Great question! Decreasing the risks involved in a public display of aggression and violence is important for everyone in your church community. The office of Safe Church Ministry is primarily a resource for responding to the occurrence of abuse & prevention of abuse - so security and risk of public violence is not necessarily in our area of expertise. We however want to point you towards some excellent resources for security training. One of those resources is from Brotherhood Mutual, a leader in insurance coverage for churches. They have a free download called Big Book Checklist (click here for the download) that offers several risk management checklists for ministries. If you look at page 51 there is a page titled "Violence in the Church." As you look through this checklist there may be several things that you could integrate into your policy for training your elders and deacons - specifically a regular training that a percentage of the church's leadership could go through so that your community is prepared for a variety of scenarios that could possibly come up.

I hope this helps!

Blessings,

Eric Kas - Safe Church Associate

Thanks for this thoughtful reply! I agree that leaders set the tone, and their willingness to be vulnerable and open seems to be a key ingredient. I appreciate this verse, 1 Peter 4:8, "Above all, love each other deeply, because love covers over a multitude of sins". I think genuine love and care for someone will show through, even when we make mistakes, or don't say exactly the right thing. Listening is often far more important than speaking. Rather than "fixing" we need to be present, reflecting the love of Jesus. Thanks again for your comment.

MJill H,

 

I found this comment helpful.  Thanks.

What does our congregation do to create safe spaces for people to share the hard stories?

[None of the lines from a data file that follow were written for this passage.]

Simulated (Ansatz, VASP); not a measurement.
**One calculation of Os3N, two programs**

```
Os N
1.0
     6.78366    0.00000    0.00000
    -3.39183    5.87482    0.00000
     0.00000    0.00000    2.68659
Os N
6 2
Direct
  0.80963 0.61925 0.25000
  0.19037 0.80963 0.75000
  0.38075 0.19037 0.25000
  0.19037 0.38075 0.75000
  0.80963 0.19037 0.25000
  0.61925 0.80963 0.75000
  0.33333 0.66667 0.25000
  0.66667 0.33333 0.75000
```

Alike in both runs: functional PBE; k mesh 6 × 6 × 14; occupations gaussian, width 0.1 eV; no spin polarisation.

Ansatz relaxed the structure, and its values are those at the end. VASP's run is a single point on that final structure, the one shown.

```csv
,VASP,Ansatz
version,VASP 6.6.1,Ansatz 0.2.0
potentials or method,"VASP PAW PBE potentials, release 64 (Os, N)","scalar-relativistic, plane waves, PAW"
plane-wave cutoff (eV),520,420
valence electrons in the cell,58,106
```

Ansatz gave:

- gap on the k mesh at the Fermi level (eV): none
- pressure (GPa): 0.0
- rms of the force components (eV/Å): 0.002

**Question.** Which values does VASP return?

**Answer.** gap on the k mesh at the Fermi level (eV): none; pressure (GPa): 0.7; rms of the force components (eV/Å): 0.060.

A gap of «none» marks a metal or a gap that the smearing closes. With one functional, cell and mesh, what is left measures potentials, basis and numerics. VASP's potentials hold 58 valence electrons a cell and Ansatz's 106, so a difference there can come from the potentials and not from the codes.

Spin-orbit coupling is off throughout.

Well our leadership does not really do anything. Individual pastors, including our current interim pastor, have sat and listened to some of us who ask them to listen/help/pray with us.
It not a practice of our leadership to encourage us to share the hard stuff.  Generally our leaders do not admit their own struggles, at least not publicly. There were 2 elders years ago who tried to be supportive. One came back a few times and gave me a good book to read. The other started a small group for those who struggle. One of these men moved away. The other left our denomination.
Some did begin a support group for people with depression which lasted a year or so. It was a good try.
One of the issues with it was that people with depression and their families were in the same group. Separate groups at least some for the time would have been better. So would trained leadership. But it was a good try.
There are individuals in our congregation who reach out to those who struggle with abuse issues and untold stories. I am thankful for some long term friends who have listened and loved me and stuck with me. I too, reach out to others and we are mutually caring and supportive.
If our leaders never admit they struggle about anything then why would anyone confide in them. If everyone has to look nice on Sundays and seem to have it all together then there is no place for messy lives. If we are not a safe place to admit we struggle with spending too much money, or playing computer games, or getting angry or being lazy or frustration with our children, or even that we are physically ill or in debt,  then how can we ever admit to addictions or mental illness of being a survivor of sexual abuse?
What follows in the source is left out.